Looking in a slightly different direction, Barea had four turnovers. The entire Miami bench committed three.

For the series, Barea has now made 5-of-23 field-goal attempts, a conversion percentage of 21.7.

*At what point do you start to question what role Peja Stojakovic can play in this series? With 5:11 to go in the first quarter, Peja did score his first points in the Finals, but it continues to feel as though the Heat quickly begin runs as soon as Peja enters the game.

Conclusion on the bench play in Game 3: As long as a single player on the Miami bench is able to essentially match Jason Terry's production, as Chalmers did here (12 points), Dallas is going to have problems.

The Mavs may have been plus-six in scoring, but that number much came inefficiently, as the Miami bench hit seven of their sixteen shots (43.8 percent). To counter that, the Dallas bench needed 24 shots to get their 25 points, hitting only 33.3 percent of their attempts.

THAT HEAVE: Nope. Shouldn't have counted.

Mario Chalmers clearly didn't yet have his foot established in the forecourt when he received a pass from the forecourt. What should've been a backcourt violation was instead, a second later, a Mario Chalmers heave from 37.

"They throw in a halfcourt shot that may have been a backcourt violation at the end of the first," Carlisle said. "That's a great play for them, and it's a tough one for us."

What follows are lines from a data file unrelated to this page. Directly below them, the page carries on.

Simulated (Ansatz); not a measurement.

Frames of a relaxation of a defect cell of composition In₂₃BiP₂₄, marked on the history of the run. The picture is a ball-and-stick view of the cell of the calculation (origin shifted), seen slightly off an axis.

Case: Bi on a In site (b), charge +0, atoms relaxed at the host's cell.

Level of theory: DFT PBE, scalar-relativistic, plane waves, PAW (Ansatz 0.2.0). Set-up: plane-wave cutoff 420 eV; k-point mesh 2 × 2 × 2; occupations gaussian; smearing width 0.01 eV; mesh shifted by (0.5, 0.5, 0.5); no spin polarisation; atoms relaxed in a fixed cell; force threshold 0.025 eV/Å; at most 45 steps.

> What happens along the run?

MAVSELLANEOUS: Chandler on Haywood: "He's definitely missed because he brings a big presence for us, but I don't want to say that's the reason why we lost because we definitely had opportunities to win." ... Dallas is now 5-1 when Dirk scores 30-plus this postseason. ... Mario Chalmers grossly outplayed his opposite number at backup point guard, J.J. Barea, Chalmers the single guy on Miami's bench who did anything – but the thing he did was make four 3-pointers. ... There's not much we can do about this except to write about it again, so here goes: It's not Dallas' turnover total (14) that is suicidal; it's the fact that the turnovers are being committed in a way that allows Miami to get into quick transition, where LeBron and Wade are allowed to jump off their "launching pads,'' as Rick calls the moment before dunk. "They are the best in the league at that,'' said Carlisle of turning the steal into often-spectacular conversions at the other end. ... Nowitzki worked his way to the line and into the score sheet -- in the last 4:56, Dirk had all 12 of Dallas' points -- and we have no complaints. When we say "Dirk needs more help,'' it can come in the other 43 minutes, you know ... A stifling Dallas defensive sequence forced Miami into one of two late-game shot-clock violation and a bit of a griping match involving LeBron and Wade. The gripes will subside. But the stifling must continue. ... Needing do-overs in a two-point loss: J-Kidd 1-of-2 at the line, Terry 4-of-6 at the line, JJB 1-of-2 at the line ...

ODDS-DEFYING: With the spectacular show being put on by Dwyane Wade, or James at times, and Dirk Nowitzki in these Finals, it's easy to get drawn into the theater of it all.

Look, NBATV is doing it!

Yet, it's hard to deny the feeling that those surrounding these players are deciding the outcome of the games.

In two of the games, the Heat's role players have outperformed those of the Mavs, and quite simply, that's been the difference. The hope was that a little home cooking would correct the shots ailing for many, and it may have for Dirk. Unfortunately, it did not for the rest.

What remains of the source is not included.